French press review 22 May 2014
European parliamentary elections and Alstom, with two weeks left to the deadline for a decision between American and German pretenders, dominate the front page stories of French dailies.
The European parliamentary elections refuse to go away.
Communist L'Humanité publishes eleven cries of anger against austerity, from artists, trade unionists, intellectuals and feminists. The message is intended to boost the energy of the anti-hardship left, against what the communist daily calls the "comfortable purring" of the out-going Strasbourg parliament, where conservatives and liberal socialists combine to sing the same sad song.
For those who oppose the 3 per cent rule (Europe's benchmark for national debt), who are terrified by the secrecy surrounding the transAtlantic trade negotiations, who want to see Europe showing more interest in social questions than monetary ones, Sunday is a chance to make a protest, even if the vote is unlikely to change the broad organisation or orientation of the trading bloc.
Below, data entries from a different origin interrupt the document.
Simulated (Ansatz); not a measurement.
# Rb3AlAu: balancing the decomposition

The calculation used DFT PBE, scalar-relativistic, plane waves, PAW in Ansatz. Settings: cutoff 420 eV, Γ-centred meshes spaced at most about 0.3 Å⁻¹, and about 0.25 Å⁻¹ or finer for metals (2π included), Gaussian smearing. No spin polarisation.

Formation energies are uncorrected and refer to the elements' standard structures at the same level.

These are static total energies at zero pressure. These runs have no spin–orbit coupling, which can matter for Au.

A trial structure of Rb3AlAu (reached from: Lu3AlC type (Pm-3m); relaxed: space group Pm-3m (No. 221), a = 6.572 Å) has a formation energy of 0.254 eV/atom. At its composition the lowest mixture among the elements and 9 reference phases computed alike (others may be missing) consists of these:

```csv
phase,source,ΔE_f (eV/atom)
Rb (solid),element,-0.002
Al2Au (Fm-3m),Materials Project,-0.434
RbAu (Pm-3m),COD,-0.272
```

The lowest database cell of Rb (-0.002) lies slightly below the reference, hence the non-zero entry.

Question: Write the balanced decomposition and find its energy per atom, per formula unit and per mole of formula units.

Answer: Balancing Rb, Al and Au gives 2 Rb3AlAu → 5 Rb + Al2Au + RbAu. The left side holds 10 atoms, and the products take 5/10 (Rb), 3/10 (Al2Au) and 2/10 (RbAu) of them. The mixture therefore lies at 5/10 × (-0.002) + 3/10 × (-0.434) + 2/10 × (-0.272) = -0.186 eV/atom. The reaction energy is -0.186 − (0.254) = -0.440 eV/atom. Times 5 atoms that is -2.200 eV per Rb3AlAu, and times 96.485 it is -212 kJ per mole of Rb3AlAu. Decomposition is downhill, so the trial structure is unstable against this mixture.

Former French president Nicolas Sarkozy is not among the dissenting voices. According to the front page of conservative Le Figaro, he's all in favour of Europe, preaching the gospel of reconciliation between those who still want to continue to believe in the 28-nation union and those who have lost the faith.
That's quite a programme, but we'll let it pass. What Sarko is very much against is Schengen, the agreements which, more-or-less, enable the free movement of people within Europe. The problem, of course, is not the Europeans, but the unfortunates who survive the sea crossing to Lampedusa and all the other dangerous ports of illegal entry.
Since some governments - he means the Italians - have failed to respect the letter of the basic deal, the whole Schengen agreement should be scrapped and replaced by something more efficient and really workable.
Le Monde looks at the sale of French engineering company, Alstom, with two weeks left to the deadline for a decision between American and German pretenders. On inside pages, Le Monde visits PK5, the muslim ghetto in Bangui, capital of the Central African Republic.
The muslim population of Bangui has decreased by an estimated 90 per cent since the start of the civil war last December. The fear is that Nigeria's Boko Haram might decide to cross the jungles of northern Cameroon and give their struggling co-religionists a bit of muscle.
A situation which would pit the Nigerian insurgents against not only the local christian anti-balaka militants, but also against the French army.